The names alone: yellow sheep river and dream dragon make me want to buy one. A lot cooler than 'xo'

The thing that sets the XO apart is the OLPC program; the way that OLPC is designing software specifically for use by children, making the mesh network viable in giving internet connections to everyone within a couple kilometers, etc.
While these other laptops might be just as cheap, they're actually just gimped home PCs, whereas the XO has utility beyond existing computers due to the nature of the OLPC organization. Of course, without an implementation plan, this is all for naught.

China is indeed 'awash' in low-cost computing options (laptop and otherwise). These are only a few of 'em. It is perhaps notable (given that this is an OLPC-centric message board) that there are multiple low-cost computing efforts in China aimed specifically at (very large) domestic rural and education markets featuring various flavours of Linux.

(OLPC board member Intel is actually involved with at least one of these, the so-called "Chang Feng" Rural Worker's PC -- of course this utilizes a Celeron!)

FYI:

The 'Loongson' (also written 'Longxin', depending on how you choose to transliterate) and 'Godson' mentioned above actually refer to the same (series of) chips, originally developed at the Chinese Academy of Science (these are sometimes billed as the 'Chinese answer to Intel and AMD'). Some observers believe that there are IP-related issues that might surface rather quickly were these things to be exported for use outside of China (whether inside PCs sold commercially ... or perhaps included in developmental aid packages?).

The "Dream Dragon" product mentioned above refers, I think, to what is now marketed as the "Fulong Mini-PC".

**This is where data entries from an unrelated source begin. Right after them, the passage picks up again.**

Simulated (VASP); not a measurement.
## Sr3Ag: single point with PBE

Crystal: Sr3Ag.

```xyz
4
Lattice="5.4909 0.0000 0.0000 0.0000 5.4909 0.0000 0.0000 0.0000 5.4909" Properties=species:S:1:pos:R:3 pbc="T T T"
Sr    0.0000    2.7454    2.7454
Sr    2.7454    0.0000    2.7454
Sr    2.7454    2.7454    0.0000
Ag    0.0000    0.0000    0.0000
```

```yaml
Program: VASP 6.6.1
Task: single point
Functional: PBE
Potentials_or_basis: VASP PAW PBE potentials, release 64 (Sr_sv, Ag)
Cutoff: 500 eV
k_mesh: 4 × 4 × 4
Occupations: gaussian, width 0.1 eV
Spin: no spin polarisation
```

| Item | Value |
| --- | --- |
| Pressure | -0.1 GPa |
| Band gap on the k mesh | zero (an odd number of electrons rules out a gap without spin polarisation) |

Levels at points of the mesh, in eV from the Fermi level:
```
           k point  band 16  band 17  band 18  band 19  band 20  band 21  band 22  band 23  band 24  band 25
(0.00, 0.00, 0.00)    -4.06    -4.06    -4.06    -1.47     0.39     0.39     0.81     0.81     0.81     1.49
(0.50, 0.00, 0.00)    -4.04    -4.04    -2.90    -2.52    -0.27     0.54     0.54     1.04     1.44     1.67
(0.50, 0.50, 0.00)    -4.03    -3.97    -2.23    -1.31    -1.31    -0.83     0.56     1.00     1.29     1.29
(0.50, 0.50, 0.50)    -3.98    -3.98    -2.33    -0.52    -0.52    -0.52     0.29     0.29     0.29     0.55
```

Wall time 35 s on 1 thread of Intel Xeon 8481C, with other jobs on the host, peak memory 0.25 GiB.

(and Steve: I am not sure how this might impact your future purchasing preferences, but 'Godson' is actually a rough approximation of the Chinese for "dog's legacy" -- small surprise that they changed the name!)

Cheers, Mike

I was the one who filmed the Municator at http://cebitvideo.com/?p=20 which got digged and reported everywhere back in March 2006.

Sadly I haven't heard from the company Yellow Sheep River since, so I don't know if they are still working on that MIPS based cheap Linux computer.

Mike, the MIPS non-aligned instruction patents have just expired so now these products could be exported to the USA with no problems.